Understanding of how to use physical interaction with complex three-dimensional terrain to generate and control locomotor transitions is also critical to advancing mobile robotics. Similar to personal computers in the 1970s, mobile robots are on the verge of becoming a major part of society. Wheeled robots like robotic vacuums and self-driving cars (figure 1a) already excel at avoiding sparse obstacles to navigate flat homes, streets and even unpaved roads, by scanning a geometric map of the environment (figure 1b) and acting upon it to transition between driving modes (figure 1c) [24]. This owes to the well-understood wheel–ground interaction physics [25,26]. Understanding of appropriate leg–ground physical interaction to generate and stabilize steady-state running and walking [5,6] enabled animal-like legged robot locomotion (such as from Boston Dynamics) on near-flat surfaces with small obstacles. However, despite progress in robot design, actuation and control for multi-modal locomotion [3], robots still struggle to make robust locomotor transitions to traverse obstacles as large as themselves, hindering important applications such as environmental monitoring in forests (figure 1d), search and rescue in rubble and extraterrestrial exploration through rocks. This is largely due to a poor understanding of physical interaction in complex three-dimensional terrain.

Figure 1.

Multi-pathway transitions to avoid and traverse obstacles. (a) View from a self-driving car. (b) Geometric map scanned. (c) Multi-pathway driving transitions to avoid obstacles. (d) Envisioned capability of robot traversing complex three-dimensional terrain with many obstacles as large as itself. (e) Abstracted challenges from diverse large obstacles. (f) Envisioned multi-pathway locomotor transitions. Image credits: (a,b), Modified with permission from [23] under Creative Commons CC-BY license. (d) Modified with permission from Luke Casey Photography. (Online version in colour.)

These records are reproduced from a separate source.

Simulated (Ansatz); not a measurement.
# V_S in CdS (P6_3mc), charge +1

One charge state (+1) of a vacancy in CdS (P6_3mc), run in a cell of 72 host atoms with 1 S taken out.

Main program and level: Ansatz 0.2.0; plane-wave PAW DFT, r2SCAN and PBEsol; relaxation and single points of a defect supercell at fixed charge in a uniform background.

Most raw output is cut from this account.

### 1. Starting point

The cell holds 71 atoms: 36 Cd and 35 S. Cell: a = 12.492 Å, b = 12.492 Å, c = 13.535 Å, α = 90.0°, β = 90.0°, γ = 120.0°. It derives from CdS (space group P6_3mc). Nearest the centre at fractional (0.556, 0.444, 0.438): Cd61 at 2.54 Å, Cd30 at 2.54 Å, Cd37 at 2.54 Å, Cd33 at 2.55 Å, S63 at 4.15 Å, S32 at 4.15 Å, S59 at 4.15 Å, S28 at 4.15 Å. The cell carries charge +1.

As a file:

A physics-based approach by creating a new field of terradynamics [21] holds promise for filling this major gap. For aerial and aquatic locomotion of animals and robots, we understand fairly well their fluid–structure interaction thanks to well-established experimental, theoretical and computational tools, such as wind tunnel and water channel, aerofoil and hydrofoil, aero- and hydrodynamic theories, and computational fluid dynamics techniques [27]. By creating controlled granular media testbeds, robotic physical models [28,29], and theoretical and computational models, recent studies elucidated how animals (and how robots should) use physical interaction with granular media to move effectively both on and within sandy terrain (see [30] for a review). The general physical principles [30] and predictive physics models [21,30] not only advanced understanding of functional morphology [31–33], muscular control [34,35] and evolution [36] of animals, but also led to new design and control strategies [28,30,37–40] that enabled a diversity of robots to traverse granular environments.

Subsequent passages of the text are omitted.